To our south were the last remaints of the East Roman empire, to our west was Albania, to our east was the islands that belonged to us, and to the north were the infidels, realms controlled by the Ottoman Empire.

Target aquired. Albania.

But before our army had finished it's restructuring, the Ottomans attacked Byzantium, forcing them to secede Morea to the Ottomans. A blow to security for Athens, but nothing to do about it. Our eyes were geared towards Albania.

On April the 13th, in the lords year 1420, a friday, we attacked Albania. Naples joined the war on the same side as Albania, but Tuscany, on my side, would deal with them. Albania was mine.

But in June, when our army arrived in Albania, it was routed. Beaten! As the shock reached Athens, the duke only sent out one command. "Attack again!"

In october, after resupplies, reinforcements and most of all, a "remoralification", our troops attacked again and were victorious. Albania was under siege, but only a month later, so was Athens, by the remainder of the Albanian forces. They were numerically in a disadvantage however, and they were left alone. The defenders of Athens would deal with them.

The Albanians soon understood a siege would be useless and abandoned it. Now started a period of skirmishes and small battles in the mountains of Albania. This continued for a year until in September 1421, the Ottoman empire declared war on us! The heathens!
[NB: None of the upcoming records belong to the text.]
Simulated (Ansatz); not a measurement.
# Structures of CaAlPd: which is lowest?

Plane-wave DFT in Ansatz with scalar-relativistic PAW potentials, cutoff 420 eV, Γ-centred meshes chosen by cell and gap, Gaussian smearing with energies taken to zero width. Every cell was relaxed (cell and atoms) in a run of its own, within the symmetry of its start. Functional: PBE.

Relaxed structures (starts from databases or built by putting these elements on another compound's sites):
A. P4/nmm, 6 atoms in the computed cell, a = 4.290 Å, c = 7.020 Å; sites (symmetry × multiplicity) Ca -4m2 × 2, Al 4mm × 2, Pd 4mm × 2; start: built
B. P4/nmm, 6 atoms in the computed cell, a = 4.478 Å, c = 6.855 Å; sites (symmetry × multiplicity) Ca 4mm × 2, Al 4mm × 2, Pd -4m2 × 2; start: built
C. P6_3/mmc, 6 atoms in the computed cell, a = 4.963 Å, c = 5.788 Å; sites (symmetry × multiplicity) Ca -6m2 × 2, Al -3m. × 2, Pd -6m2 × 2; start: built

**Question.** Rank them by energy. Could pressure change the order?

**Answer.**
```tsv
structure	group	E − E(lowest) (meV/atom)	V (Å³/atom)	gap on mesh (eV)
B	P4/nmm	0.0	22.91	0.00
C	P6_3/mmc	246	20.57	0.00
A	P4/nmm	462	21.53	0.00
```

Three months later, Albania was under complete Athenian control, and was summarily annexed. Our starved army could do nothing however, and Athens fell to Ottoman forces in February 1422. Their army marched towards Albania, but before they got there, our army boarded the fleet captured from the Albanians and set sail for Morea. A game of maneuvers was the war now. We could not lose the army that was so precious to us. To top it all off, we even had to take a loan from the Venetians to cover our war expenses.

Thus it went. Until september 1424. Tuscany had fallen to the Ottomans and was annexed. The Pope was reportedly furious! Then, in March 1425, Albania fell and in the following peace treaty pushed onto us, Albania was now under the Ottomans.

Weakened to the extreme, unable to pay off loans and ignored by the rest of Christendom, we lived our silent lives in Athens, surrounded by enemies on all sides, except to the east. The Venetians who controlled the Cyclades were only marginal enemies.

The Ottomans expanded rapidly in Asia Minor at the expense of Trabizond and Dulkadir, and in Christendom, Serbia and Wallachia soon fell to the Ottoman hordes. We were just waiting in line.

And thus it came to be, in April 1437, that the Ottomans declared war again. With no allies, the fight was short, and not even desperate. The duchy ceased to exist, and the Ottomans went on with their crusade.
 
Wow. It's nice to see the Ottomans being so appropriately over-powered for once, and (no offense) nice to see the player actually get taken down by an AI country. Before you know it (gasp) the Ottomans will actually be capturing Constantinople!
And actually the annexation of Tuscany is promising as well. In my EU 1 games the computer tended to have a real problem amphibiously invading and annexing countries. A good sign.
And good AAR, as well.
 
I've recreated the Byzantine Empire just now, so I do consider myself a "good" EU player. No offense taken though :) It was just impossible to win that game. When all of Europe hates out, the Ottomans have a CB on you, you pull in 5 ducats every year and can't even buy army equipment, then there's not really much you can do :)

And...

*checks game logs*

Yep, Constantinople fell. Capital changed as well for the Ottomans.